The spreadsheet can be found here.

Yet no sensible person thinks that this should be halted. On the contrary, it needs to developed as this adding of value is the basis of any country’s prosperity. In particular it is the primary source of this economy's increased prosperity over several decades.

What opponents of measures to boost the economy seem to have in mind is the personal consumption of imports. Perhaps the belief is that the masses are chewing too much chorizo, or swilling too much chardonnay. But in the same year, personal consumption of imports was just €10.6bn, just 9.4% of the total import bill. It was also just 10.7% of total personal consumption of €98.7bn. The overwheliming bulk of personal consumption is of goods and servces produced here (mainly the latter).

These ratios are lower than in many countries which did adopt measures to boost growth. They in no way undermine the case for government action to revive the economy.


Antoin O Lachtnain said...

No, chorizo is not what they have in mind. What they have in mind is that if the state decides to replace the windows on a state building in Dundalk, the best bid will quite likely come from Northern Ireland. All the money will flow to that economy, not this one and will multiply in that economy, not this one. Even if an Irish contractor gets the job, it is likely that a lot of the manufacturing will be done further afield. For sure, we will save oil heating the building, but this saving will be made over a ten or twenty year period. But we are running out of cash now.

The whole point of stimulus spending is that you create immediate spending and multipliers in this economy, not the neighbouring one. You get the long term benefits too, it's true, but that's only part of the reason for doing it.

Conor McCabe said...

"the best bid will quite likely come from Northern Ireland. All the money will flow to that economy, not this one and will multiply in that economy, not this one. "
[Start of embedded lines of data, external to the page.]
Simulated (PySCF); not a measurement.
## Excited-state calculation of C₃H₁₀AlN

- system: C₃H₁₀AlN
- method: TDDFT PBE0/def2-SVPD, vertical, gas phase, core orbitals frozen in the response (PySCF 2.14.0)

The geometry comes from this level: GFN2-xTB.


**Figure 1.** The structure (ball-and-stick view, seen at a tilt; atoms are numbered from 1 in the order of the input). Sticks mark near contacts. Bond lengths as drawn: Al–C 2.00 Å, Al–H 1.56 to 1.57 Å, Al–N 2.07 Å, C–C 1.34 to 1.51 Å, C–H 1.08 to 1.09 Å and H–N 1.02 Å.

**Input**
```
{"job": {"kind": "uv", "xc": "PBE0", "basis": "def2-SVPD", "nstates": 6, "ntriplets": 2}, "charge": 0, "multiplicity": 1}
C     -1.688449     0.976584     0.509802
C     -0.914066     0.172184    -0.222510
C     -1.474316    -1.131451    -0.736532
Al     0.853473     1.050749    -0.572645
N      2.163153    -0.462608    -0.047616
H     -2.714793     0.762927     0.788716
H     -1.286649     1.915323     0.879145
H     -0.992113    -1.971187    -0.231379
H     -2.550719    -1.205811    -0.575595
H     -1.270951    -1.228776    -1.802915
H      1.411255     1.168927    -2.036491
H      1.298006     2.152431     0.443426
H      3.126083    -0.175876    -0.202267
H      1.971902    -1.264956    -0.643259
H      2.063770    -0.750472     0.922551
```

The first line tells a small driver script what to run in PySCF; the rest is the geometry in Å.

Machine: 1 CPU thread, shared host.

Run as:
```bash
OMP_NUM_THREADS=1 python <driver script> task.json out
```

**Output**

Have you any evidence for that, Antoin, because all the information we have on the awarding of state contracts shows that over 2/3rds of those contracts go to Irish companies.

Have you discovered evidence to show otherwise, or is this just another "hunch" that he can add to the list of hunches which pass for analysis in Ireland these days?

Anonymous said...


The same spreadsheet refered to above refutes this assertion. Government consumption of imports is negligible.

At the same time it is very likely that increased investment by government would cause the private sector to increase its own activity- that would be one of the purposes of increasing government activity.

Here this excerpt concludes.